Why children starve to death in a world of plenty
November 15, 2002 | Page 2
GOVERNMENTS IN the world's richest countries are letting millions of people starve to death, according to a report by the United Nations (UN) Commission on Human Rights.
Every year, the report says, lack of food claims nearly 36 million lives. "Every seven seconds, a child under 10 years of age dies from the direct or indirect effects of hunger," Jean Siegler, special rapporteur of the commission told InterPress Service.
The real problem, according to the UN, isn't a lack of food or resources. It's a lack of promised action by governments of the advanced world.
Some 815 million people go hungry around the world today, according to the UN Food and Agriculture Organization. In many countries, particularly in Southern Africa, the situation is deteriorating, not improving. Yet while the World Food Program appealed for $611 million in food and non-food support for southern Africa in mid-July, Western countries have promised only about one-third of that amount.
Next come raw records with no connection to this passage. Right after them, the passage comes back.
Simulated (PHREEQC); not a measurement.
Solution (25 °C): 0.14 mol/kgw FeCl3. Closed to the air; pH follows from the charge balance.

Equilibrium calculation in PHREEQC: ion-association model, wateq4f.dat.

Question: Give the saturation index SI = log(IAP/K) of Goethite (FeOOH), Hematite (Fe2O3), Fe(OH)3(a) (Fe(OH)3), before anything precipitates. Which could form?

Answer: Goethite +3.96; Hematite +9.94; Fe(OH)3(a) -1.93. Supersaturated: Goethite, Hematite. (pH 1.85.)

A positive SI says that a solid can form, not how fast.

Siegler pointed to "profound contradictions" in the actions of some states that claim free trade in agriculture is the way to reduce hunger--at the same time as they protect their own economies with huge agricultural subsidies.
Earlier this year, for example, the U.S. announced a package that would increase agricultural subsidies by $180 billion over the next 10 years. "It is clear that these actions contribute to the profound inequities within the current international trading system, with severe impacts on the realization of the right to food, particularly in developing countries," Siegler said.